A copy of the Nov. 28, 1983, “College Basketball Preview” issue of Sports Illustrated, featuring Michael Jordan’s first appearance on the magazine’s cover (alongside North Carolina teammate Sam Perkins), sold for $229,360 at auction through Goldin on Saturday night. The sale set a public record for a graded magazine of any kind, beating the previous record — a copy of Jordan’s Dec. 10, 1984, Sports Illustrated “A Star is Born” cover appearance graded a 9.6 by CGC (on a scale to 10) that sold in 2023 — by just over $100,000.
What made the magazine that sold Saturday so exceptional was not just that it was Jordan’s first SI cover appearance, but it’s the only example to get a 9.6 grade from PSA to date. The caveat there, however, is that PSA, which is best known for grading trading cards, just began grading magazines last summer (see its grading scale here). CGC, which is best known for grading comic books, has been grading magazines since 2009 and also has one 9.6-graded copy of the same issue in its registry.
The 1983 “College Basketball Preview” issue, which has an original price of $1.75 printed on it, is particularly tough to get a high grade since it has a fold-out cover and was printed before most collectors knew to save anything and everything related to Jordan. The “A Star is Born” issue has four CGC 9.8s and five 9.6s.

The $229,360 issue of Sports Illustrated. Photo courtesy of Goldin Auctions.
But before any longtime Sports Illustrated collector runs off to get stacks of magazines graded, a word of warning: The vast majority of highest-grade magazines are newsstand copies and not subscription copies. Since the latter had address stickers glued to the cover, they don’t grade as well as the cleaner newsstand copies with unblemished covers. Ungraded copies of the ’83 “College Basketball Preview” issue have recently sold on eBay for between $80 and $355 with newsstand versions commanding the higher prices.

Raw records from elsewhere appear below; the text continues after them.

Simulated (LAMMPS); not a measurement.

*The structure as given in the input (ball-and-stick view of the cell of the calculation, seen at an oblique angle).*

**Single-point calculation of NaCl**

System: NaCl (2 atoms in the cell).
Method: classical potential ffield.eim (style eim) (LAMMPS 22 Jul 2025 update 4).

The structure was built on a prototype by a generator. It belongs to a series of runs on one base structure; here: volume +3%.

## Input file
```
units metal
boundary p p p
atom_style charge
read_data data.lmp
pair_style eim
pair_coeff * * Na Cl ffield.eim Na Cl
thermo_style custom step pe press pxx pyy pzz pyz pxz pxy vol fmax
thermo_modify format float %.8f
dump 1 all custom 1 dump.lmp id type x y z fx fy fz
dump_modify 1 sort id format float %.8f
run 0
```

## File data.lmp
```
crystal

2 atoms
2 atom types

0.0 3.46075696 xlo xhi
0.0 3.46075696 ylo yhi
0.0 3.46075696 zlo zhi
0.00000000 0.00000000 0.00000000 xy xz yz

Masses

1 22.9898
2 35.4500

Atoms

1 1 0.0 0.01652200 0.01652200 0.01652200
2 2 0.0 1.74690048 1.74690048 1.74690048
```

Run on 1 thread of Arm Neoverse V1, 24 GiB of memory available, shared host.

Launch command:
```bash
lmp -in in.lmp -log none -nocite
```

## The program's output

Graded magazines are just a small and nascent niche of the sports collectibles world that Jordan dominates from trading cards to game-worn memorabilia and sneakers. His name is still the most searched of any athlete each month on eBay, and he was the only athlete to make the marketplace’s top 10 collectibles search terms for 2025. There have been 11 publicly known sales of $1 million or more for Jordan cards, with the highest being his and LeBron James’ autographed 2007 Upper Deck Exquisite dual Logoman card, which sold for a record $12.9 million last year. His jersey from Game 1 of the 1998 NBA Finals is the second-highest game-worn jersey sale to date ($10 million, behind Babe Ruth’s 1932 World Series “Called Shot” jersey, which sold for $24.12 million). The Air Jordan 13s he wore in the ’98 Finals hold the public sneaker sale record at $2.2 million.